Church of Saint-Martin

    Martinvast, church of Notre Dame
   
Octeville, church of St Martin
   
Tollevast, church of St Martin.
These three rural churches of northern Cotentin constitute a small family of highly individual Romanesque parish buildings.

Despite additions which have profoundly affected Octeville and Martinvast, their family relationship stems from their proximity to one another, the influence of Lessay, and the patronage of the Cherbourg abbey of Notre-Dame du Vœu. Their layout combines a rectangular nave, covered by a timber-framed roof, and a long narrow choir of two bays extended by a semi-circular apse. The walls are built of small irregular courses of stonework. Narrow openings distribute the light parsimoniously.
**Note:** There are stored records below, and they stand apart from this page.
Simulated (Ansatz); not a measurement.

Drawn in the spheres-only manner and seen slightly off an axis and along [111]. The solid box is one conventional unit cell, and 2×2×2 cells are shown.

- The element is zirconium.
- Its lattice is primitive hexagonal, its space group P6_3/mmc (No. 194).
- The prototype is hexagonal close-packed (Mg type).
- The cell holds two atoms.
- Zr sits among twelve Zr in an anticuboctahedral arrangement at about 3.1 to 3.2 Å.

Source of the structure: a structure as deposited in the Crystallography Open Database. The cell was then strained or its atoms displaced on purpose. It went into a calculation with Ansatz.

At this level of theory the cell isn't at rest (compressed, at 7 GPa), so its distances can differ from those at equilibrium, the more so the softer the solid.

The elevation is also simple: the semi-circular apse is punctuated by flat buttresses (in Tollevast), engaged columns (in Octeville), or both superimposed (at Martinvast), and is decorated by a row of corbels carved with grotesque figures and barbarian heads. The square bay of the choir subtly dominates the east end with a gable. A short central tower (modified at Octeville and Martinvast) adds a third level.

This simple composition, characteristic of rural churches, is accompanied by a balance inherited from the Romanesque abbey churches, with its distribution of the components on several levels (which have been compromised by later additions at Martinvast and Octeville), and its sense of proportion.

The influence of the abbeys of Vœu and Lessay explains the care lavished on the vaulting in the choir. The vaulting of the two bays, reinforced by heavy ribs provided with wide projecting half-round moulding on a thick strip.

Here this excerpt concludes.